Question 2.5: The link in Fig. 2-18a is subjected to two forces F1 and F2.......
The link in Fig. 2-18a is subjected to two forces \mathbf{F}_{1} and \mathbf{F}_{2}. Determine the magnitude and direction of the resultant force.
I
Scalar Notation. First we resolve each force into its x and y components, Fig. 2-18 b, then we sum these components algebraically.

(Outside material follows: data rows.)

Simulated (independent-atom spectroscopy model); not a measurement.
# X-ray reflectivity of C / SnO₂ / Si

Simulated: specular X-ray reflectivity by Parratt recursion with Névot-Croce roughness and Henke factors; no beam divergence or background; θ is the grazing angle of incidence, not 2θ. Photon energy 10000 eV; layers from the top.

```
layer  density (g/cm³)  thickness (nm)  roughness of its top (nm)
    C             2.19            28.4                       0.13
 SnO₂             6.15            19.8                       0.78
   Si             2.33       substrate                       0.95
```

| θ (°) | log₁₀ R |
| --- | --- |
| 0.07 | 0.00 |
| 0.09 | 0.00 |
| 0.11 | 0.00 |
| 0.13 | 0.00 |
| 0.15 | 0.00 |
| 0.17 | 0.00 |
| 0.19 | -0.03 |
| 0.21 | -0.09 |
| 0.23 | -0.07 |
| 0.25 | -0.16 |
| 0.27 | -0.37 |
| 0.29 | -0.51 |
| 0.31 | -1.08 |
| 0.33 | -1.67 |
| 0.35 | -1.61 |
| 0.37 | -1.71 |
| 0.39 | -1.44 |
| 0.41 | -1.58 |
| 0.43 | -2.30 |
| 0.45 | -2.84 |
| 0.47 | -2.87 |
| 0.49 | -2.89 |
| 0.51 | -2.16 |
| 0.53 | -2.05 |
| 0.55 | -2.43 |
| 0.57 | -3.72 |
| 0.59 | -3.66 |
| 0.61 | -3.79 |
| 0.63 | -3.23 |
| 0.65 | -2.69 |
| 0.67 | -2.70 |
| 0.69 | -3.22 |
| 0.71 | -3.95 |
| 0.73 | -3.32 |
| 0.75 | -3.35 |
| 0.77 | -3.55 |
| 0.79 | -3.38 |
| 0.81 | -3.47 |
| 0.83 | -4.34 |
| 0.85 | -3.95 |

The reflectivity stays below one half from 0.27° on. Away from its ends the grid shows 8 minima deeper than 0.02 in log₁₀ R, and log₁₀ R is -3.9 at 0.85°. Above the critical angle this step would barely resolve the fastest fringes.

\begin{array}{rlrl} \stackrel{十}{\rightarrow}\left(F_{R}\right)_{x} \quad =\Sigma F_{x} ; \quad\left(F_{R}\right)_{x} & =600 \cos 30^{\circ} \mathrm{N}-400 \sin 45^{\circ} \mathrm{N} \\ & =236.8 \mathrm{~N} \rightarrow \\ +\uparrow\left(F_{R}\right)_{y}=\Sigma F_{y} ; \quad \left(F_{R}\right)_{y} & =600 \sin 30^{\circ} \mathrm{N}+400 \cos 45^{\circ} \mathrm{N} \\ & =582.8 \mathrm{~N} \uparrow \end{array}
The resultant force, shown in Fig. 2-18 c, has a magnitude of
\begin{aligned} F_{R} & =\sqrt{(236.8 \mathrm{~N})^{2}+(582.8 \mathrm{~N})^{2}} \\ & =629 \mathrm{~N} \end{aligned}
From the vector addition,
\theta=\tan ^{-1}\left(\frac{582.8 \mathrm{~N}}{236.8 \mathrm{~N}}\right)=67.9^{\circ}
II
Cartesian Vector Notation. From Fig. 2-18b, each force is first expressed as a Cartesian vector.
\begin{aligned} & \mathbf{F}_{1}=\left\{600 \cos 30^{\circ} \mathbf{i}+600 \sin 30^{\circ} \mathbf{j}\right\} \mathbf{N} \\ & \mathbf{F}_{2}=\left\{-400 \sin 45^{\circ} \mathbf{i}+400 \cos 45^{\circ} \mathbf{j}\right\} \mathbf{N} \end{aligned}
Then,
\begin{aligned} \mathbf{F}_{R}=\mathbf{F}_{1}+\mathbf{F}_{2}= & \left(600 \cos 30^{\circ} \mathrm{N}-400 \sin 45^{\circ} \mathrm{N}\right) \mathbf{i} \\ & +\left(600 \sin 30^{\circ} \mathrm{N}+400 \cos 45^{\circ} \mathrm{N}\right) \mathbf{j} \\ = & \{236.8 \mathbf{i}+582.8 \mathbf{j}\} \mathrm{N} \end{aligned}
The magnitude and direction of \mathbf{F}_{R} are determined in the same manner as before.
NOTE: Comparing the two methods of solution, notice that the use of scalar notation is more efficient since the components can be found directly, without first having to express each force as a Cartesian vector before adding the components. Later, however, we will show that Cartesian vector analysis is very beneficial for solving three-dimensional problems.